Bro, if you can rival a dog fart… you ain’t eating right.
I make the dogs run!
Just eat the dog food. It’ll come.
I almost posted that I already do that… My wife reads some of my posts though. I’m not that ready to meet the maker just yet.
You’ll be eating dog food and farting in the dog house.
Yep, lol she might just actually force-feed ya some, just so you know the diff!
Now its farts!!!
Is nothing sacred around here?
Bunch of sickos!
But I like it.
lol I think we’ve probably hit on subjects from the entire alphabet A to Z, up in here at one time or the other. You, of all people should know nothing is scared!
Really we are just a bunch of 9 year old pot growers that still find farts hilarious! lol
Well… they ARE! Especially if ya can make someone curl their lips!

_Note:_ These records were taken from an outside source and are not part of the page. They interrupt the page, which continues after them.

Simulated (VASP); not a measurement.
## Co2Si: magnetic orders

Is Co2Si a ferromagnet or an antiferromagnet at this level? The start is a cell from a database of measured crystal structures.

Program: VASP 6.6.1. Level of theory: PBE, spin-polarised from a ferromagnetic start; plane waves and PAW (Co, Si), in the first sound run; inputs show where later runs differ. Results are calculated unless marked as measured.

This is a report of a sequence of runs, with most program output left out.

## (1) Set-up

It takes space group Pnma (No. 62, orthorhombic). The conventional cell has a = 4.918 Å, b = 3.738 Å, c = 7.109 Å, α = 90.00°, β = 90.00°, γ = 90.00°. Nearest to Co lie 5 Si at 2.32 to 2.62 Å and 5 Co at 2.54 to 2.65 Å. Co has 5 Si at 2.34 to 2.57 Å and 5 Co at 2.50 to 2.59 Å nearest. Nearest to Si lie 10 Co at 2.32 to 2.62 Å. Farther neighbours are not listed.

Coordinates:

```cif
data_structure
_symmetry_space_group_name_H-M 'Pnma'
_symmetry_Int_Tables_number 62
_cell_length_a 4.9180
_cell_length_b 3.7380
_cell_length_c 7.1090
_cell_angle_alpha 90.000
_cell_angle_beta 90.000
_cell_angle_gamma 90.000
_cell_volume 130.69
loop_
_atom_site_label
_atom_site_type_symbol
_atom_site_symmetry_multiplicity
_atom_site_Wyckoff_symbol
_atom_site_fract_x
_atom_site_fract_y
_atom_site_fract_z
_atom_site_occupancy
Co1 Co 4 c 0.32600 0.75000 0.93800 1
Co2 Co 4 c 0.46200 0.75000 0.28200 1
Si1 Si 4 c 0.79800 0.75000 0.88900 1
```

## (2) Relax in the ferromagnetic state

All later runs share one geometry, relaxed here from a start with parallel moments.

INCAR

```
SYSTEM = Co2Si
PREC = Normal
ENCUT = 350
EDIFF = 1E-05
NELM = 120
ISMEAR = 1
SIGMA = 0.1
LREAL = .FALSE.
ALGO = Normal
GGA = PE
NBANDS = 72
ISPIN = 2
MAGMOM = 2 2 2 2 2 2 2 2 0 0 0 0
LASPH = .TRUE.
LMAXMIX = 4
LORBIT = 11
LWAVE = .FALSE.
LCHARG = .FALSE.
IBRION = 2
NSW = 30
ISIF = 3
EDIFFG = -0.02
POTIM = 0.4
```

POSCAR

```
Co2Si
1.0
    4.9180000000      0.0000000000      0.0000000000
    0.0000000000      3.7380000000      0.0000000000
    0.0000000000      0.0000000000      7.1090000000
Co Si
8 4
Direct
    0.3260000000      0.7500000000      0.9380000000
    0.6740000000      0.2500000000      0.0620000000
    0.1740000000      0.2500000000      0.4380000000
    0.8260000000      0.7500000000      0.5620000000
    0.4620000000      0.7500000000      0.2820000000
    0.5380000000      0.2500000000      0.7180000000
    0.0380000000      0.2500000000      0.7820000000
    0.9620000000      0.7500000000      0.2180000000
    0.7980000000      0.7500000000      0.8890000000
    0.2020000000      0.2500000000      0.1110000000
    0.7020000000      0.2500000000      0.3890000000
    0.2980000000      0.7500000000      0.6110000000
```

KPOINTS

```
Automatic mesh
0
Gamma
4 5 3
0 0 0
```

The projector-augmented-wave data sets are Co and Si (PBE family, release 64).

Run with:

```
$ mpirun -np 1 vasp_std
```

I just don’t go for those stealth farters! How sneaky is an SBD anyway! That’s just not fair. Who ya gonna blame! Fights start that way! It’s just inconsiderate if you ask me.
JUST OWN IT!!!
But but but… it’s more fun to make folks guess. Unless you’re like me, lol from a family of farters. my pop n grampa used to have competitions to see who could cut the worst ones on a job site or in the fields. Mom and grandma had a standing rule though, no farts at the table!
Man we are a bunch of uncouth barbarians! We should at least say “Pardon me, I must leave the room. I have the vapors.”
That would be the gentlemanly thing to do.
There’s a guy on YouTube that farts in front of people not real farts. But he will do the fart and then comment on it, like, “That’s gonna leave a stain!” Or something funny like that.
Farts a frickin hilarious.
Except at the dinner table. We do have SOME morals.
Yeah there are limits, lol
Damn lol you can tell that was a relief!
How do YOU smell relief???
Hey Johnny! This city fella went up into the country Duck hunting. He shot a duck and it fell in an old farmers barnyard. As he was picking it up, the farmer came out and said What are you doing on my land. The city guy says , I’m getting my duck. The farmer says that’s my duck, it’s on my land. Bu but I shot it the city guy says. Farmer says well the way we settle these matters round here is I kick you in the groin as hard as I can, and then you kick me. Last man standing gets the duck. As the city guy is trying to think of something to say, the farmer hauls off and kicks him in the groin as hard as he could. Damn near killed him, but he stayed up leaning against the barn. So then city says ok now my turn to kick you. Farmer says , thats not necessary, You can have the duck.